Currently I’m trying to model our topology in consul’s key value store but lists of values are not intuitive. Consul seems to only store strings, so without doing string parsing / casting I am unable to get complicated values out.

For example, I’d like to store something like this:

/roles/zookeeper/zones = [‘us-west-2a’, ‘us-west-2b’, ‘us-west-2c’]

and when I do a query against consul I could get back a list to work with. Since I can’t I had been doing terrible things like this:

def get_keys(self):
        output = {}
        for k, v in self.session.kv.items().iteritems():
            if not v is None and type(v) is str and v.startswith("[") and v.endswith("]"):
                output[k] = v.replace('[', '').replace(']', '').split(', ')
            else:
                output[k] = v
        return output

Reading the Consul API docs closer though I found that they have a weird implementation to support this. Specifically:

It is possible to also only list keys without their values by using the “?keys” query parameter along with a GET request. This will return a list of the keys under the given prefix. The optional “?separator=” can be used to list only up to a given separator.

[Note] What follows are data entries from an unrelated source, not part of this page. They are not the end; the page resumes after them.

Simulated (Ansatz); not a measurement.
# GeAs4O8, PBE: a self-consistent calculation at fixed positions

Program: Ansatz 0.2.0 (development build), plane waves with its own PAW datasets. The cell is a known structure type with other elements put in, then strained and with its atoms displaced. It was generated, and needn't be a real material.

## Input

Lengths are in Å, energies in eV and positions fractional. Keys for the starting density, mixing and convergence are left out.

For example, listing “/web/” with a “/” seperator may return:

[ “/web/bar”, “/web/foo”, “/web/subdir/” ] Using the key listing method may be suitable when you do not need the values or flags, or want to implement a key-space explorer.

So I dug into the (simple) consulate find method and added support for ?keys to it. The pull request logged with consulate and we can use my consulate fork for the time being.